In addition, the agents told the family they planned to remove from the columnist's archive - which has yet to be catalogued - any document they came across that was stamped "secret" or "confidential," or was otherwise classified.
"He would be rolling over in his grave to think that the FBI was going to go crawling through his papers willy-nilly," said the son of the legendary investigative journalist.
Anderson built a 50-year career largely on government leaks, and many of his secrets may have died with him. But he helped expose the Iran-Contra scandal and a CIA plan to assassinate Fidel Castro, CBS News correspondent Bob Orr reports. A paper trail might remain — he once posed on the cover of Parade Magazine clutching secret government papers.
In an interview with The Washington Post, Anderson also says the family is outraged at what it calls government overreaching and "a dangerous departure" from First Amendment press protections and believes that if Jack Anderson were alive "he would resist the government's efforts with all the energy he could muster."
Anderson's relatives are not the only ones hearing from FBI agents interested in the personal papers of the Pulitzer Prize-winning columnist.
Mark Feldstein, a George Washington University journalism professor and Anderson biographer, says he was visited by two agents at his Washington-area home in March.
"They flashed their badges and said they needed access to the papers," said Feldstein, a former investigative reporter. Anderson donated his papers to the university, but the family has not yet formally signed them over. In a statement, the FBI said: "These documents contain information, such as sensitive sources and methods."
But that's exactly why a friends, family and journalists say Anderson wouldn't give them up.
The government snooping comes as the Bush Admninistration is pushing leak investigations involving reporters covering the CIA and the National Security Agency, Orr reports. "It's really just a small part of a much broader assault that this administration has been conducting on the news media," Feldstein said.
FBI Special Agent Richard Kolko, a spokesman in Washington, confirmed that the bureau wants to search the Anderson archive and remove classified materials before they are made available to the public. "It has been determined that, among the papers, there are a number of U.S. government documents containing classified information," Kolko said, declining to say how the FBI knows.
The documents contain information about sources and methods used by U.S. intelligence agencies, he said.

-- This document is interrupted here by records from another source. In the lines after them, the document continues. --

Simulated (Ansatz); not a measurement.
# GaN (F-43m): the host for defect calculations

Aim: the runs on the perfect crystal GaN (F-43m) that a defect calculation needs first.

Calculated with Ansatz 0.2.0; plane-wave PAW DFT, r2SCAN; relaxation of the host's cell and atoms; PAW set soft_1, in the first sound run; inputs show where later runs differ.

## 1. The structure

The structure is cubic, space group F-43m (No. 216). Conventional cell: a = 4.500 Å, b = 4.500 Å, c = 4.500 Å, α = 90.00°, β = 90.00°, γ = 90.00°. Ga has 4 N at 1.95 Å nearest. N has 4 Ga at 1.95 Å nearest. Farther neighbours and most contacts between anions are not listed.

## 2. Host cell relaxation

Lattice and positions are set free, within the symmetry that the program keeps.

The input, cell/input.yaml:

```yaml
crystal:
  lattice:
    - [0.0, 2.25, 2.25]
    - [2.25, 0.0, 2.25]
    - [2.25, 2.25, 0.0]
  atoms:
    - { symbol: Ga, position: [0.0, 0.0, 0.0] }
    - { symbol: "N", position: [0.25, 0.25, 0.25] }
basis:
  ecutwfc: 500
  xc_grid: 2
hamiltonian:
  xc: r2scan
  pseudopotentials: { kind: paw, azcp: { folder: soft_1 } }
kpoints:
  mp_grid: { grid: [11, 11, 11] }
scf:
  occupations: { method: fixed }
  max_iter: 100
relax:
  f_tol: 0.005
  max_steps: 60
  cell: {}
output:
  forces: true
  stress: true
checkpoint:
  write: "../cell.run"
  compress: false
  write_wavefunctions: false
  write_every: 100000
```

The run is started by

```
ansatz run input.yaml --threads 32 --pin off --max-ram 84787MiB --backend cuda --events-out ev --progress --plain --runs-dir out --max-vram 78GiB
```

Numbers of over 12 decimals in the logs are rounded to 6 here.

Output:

"Under the law, no private person may possess classified documents that were illegally provided to them. There is no legal basis under which a third party could retain them as part of an estate. The documents remain the property of the U.S. government," Kolko said.
Anderson died in December at age 83 after a career in which he broke several big scandals and earned a place on President Nixon's "enemies list." Authorities on several occasions tried to find the source of leaked information that became a staple of his syndicated column.